Department of Justice Simplifies Pardon Certificate Procedure

Stephen Andrews
09 Mar 2023

Getting proof of pardon has just gotten easier. A pardon is applicable for low-level federal marijuana-related convictions. President Biden announced last October a full, unconditional, and absolute pardon for prior federal and D.C. offenses for the simple possession of cannabis. It's estimated that his amnesty will help clear the records of at least 6,000 individuals, some of whom have faced barriers to housing, employment, or education decades after their conviction has been made.

Getting proof of pardon for federal low-level cannabis convictions will get more manageable through a web application supported by the Office of the Pardon Attorney.
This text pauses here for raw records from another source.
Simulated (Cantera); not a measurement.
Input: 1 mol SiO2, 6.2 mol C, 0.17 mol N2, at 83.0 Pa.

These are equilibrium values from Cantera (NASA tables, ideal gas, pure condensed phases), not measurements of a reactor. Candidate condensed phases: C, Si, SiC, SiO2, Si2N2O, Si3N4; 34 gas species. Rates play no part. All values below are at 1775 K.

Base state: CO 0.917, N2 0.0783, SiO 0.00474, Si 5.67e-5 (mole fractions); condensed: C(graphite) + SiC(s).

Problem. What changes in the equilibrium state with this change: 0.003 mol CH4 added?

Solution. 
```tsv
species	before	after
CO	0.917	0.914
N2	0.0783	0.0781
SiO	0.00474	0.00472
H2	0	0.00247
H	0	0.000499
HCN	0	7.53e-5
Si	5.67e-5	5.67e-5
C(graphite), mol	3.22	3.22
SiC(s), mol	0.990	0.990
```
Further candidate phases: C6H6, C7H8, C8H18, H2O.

The U.S. Department of Justice made the announcement on March 3. The department is launching an online application to make the process easier for people who are eligible to obtain proof of pardon. 

The online application will be available on the Office of the Pardon Attorney's website: Application for Certificate of Pardon

Who qualifies for a pardon?

  • Anyone who, on or before Oct. 6, 2022 (when the President announced the pardon), was charged with or convicted of simple possession of cannabis by either a federal or D.C. Superior court.
  • The person is a U.S. citizen or has a legally regulated residence status at the time of the conviction.
  • The person was a U.S. citizen or a legal permanent resident on Oct. 6, 2022. 

The online application allows eligible individuals to submit documentation to the Office of the Pardon Attorney to receive a certificate that says the convicted was pardoned on Oct. 6, 2022, for simple possession of marihuana. 

The documentation that needs to be submitted includes personal information, case information (such as docket or case number and the code section that was charged), copies of charging documents (indictment, complaint, criminal information, etc.), and conviction documents where the exact date of the sentence is legible. 

The President's pardon assists pardoned cases by removing civil or legal penalties, including restrictions on the right to vote, hold an office, or sit on a jury. The online process makes getting proof of pardon simpler and faster for everyone seeking employment, bonds, licenses, etc. President Biden said last October that the pardon is here to "help relieve the consequences arising from these [low-level marijuana-related] convictions." 

Those convicted of a state-level cannabis offense do not qualify for the President's pardon. However, Biden has instructed governors to follow suit and implement similar state-level pardons. Last November, governor Kathy Brown of Oregon was the first to announce state-level pardons, which will benefit nearly 50,000 cases. More state governors are expected to announce pardons soon for the same category of low-level cannabis-related offenses.